Emotion is defined as a natural instinctive state of mind deriving from one’s circumstances, mood, or relationships with others. Emotions are believed to be species specific rather than culture-specific. In the case of humans, emotions are expressed through behavior, actions, thoughts and feelings. Among these expressions facial expressions is one of the most natural forms of display of human emotions. Facial expressions in humans are controlled by the action of more than 40 muscles. A motion detector, such as Kinect, used for gaming can track the movements of these muscles. Using a machine learning technique, these movements can be classified as different emotions.
We used the client-server architecture for our experiments. All the training is done on the server side. For the server system, we used an Intel core i7 6700 HQ processor with four processor cores and an NVIDIA graphics processor using the common unified device architecture (CUDA) with 512 GPU cores. Since we did not do any training on the client side, we used a much less resource intensive system with only a dual-core Intel core i5 processor.
For detecting motion, we used a Microsoft Kinect for Windows sensor. It has an RGB camera which can record frames at a rate of 30 fps. This speed was adequate for us to capture the required frames for our task. It also provided a special set of configurations for the depth sensor to detect the nearby objects. The distances were categorized as too near, normal, too far, or unknown. The too near value means an object was detected, but it is too near to the sensor to provide a reliable distance measurement. The too far value means an object was detected, but too far to reliably measure. The unknown value means no object was detected. As we can see from the figure, in the near range, any depth from 0.4 m to 3 m can be efficiently captured. This depth data can be converted to RGB value for further processing.
For the early training, we use the Cohn-Kanade dataset. This is an AU-Coded Facial Expression Database for research in automatic facial image analysis and synthesis and for perceptual studies. It includes 486 sequences from 97 posers. Each sequence begins with a neutral expression and proceeds to a peak expression. The peak expression for each sequence is encoded using FACS and given an emotion label. For the late training phase, samples were recorded directly from end users on the client system and their facial expressions were tracked using the Kinect sensors.

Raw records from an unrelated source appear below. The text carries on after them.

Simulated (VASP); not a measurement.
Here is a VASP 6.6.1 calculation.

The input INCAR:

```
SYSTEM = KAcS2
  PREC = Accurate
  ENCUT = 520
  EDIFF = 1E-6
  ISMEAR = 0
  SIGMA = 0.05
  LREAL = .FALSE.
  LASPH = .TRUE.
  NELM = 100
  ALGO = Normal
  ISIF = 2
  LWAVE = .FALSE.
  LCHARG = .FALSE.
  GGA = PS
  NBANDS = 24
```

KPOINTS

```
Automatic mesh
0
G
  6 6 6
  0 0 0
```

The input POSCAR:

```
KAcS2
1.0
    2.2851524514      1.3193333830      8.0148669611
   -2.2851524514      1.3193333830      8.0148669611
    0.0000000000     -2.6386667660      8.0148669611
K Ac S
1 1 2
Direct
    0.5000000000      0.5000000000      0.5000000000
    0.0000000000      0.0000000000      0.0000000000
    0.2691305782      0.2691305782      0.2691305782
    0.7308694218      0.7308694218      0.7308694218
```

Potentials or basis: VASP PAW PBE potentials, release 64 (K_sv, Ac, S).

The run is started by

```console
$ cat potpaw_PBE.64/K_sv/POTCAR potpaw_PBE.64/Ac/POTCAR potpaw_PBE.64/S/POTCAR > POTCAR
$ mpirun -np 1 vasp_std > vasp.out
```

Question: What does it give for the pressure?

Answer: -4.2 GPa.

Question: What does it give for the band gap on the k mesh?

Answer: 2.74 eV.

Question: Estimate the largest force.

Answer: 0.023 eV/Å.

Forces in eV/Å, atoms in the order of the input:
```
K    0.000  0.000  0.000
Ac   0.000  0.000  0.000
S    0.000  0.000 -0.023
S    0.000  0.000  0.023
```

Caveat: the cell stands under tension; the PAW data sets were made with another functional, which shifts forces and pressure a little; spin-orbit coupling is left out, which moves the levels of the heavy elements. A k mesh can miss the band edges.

Confusion matrix for the early training phase
We modified a level of an open source version of a video game similar to the famous classic video game Super Mario Bros to incorporate information about player emotions. We altered the gameplay to make it easier if the player appeared angry, or sad and make it tougher if the player appeared happy. To test our system we relied on user feedback. Users were asked to play the unmodified levels and their modified versions in a blind test.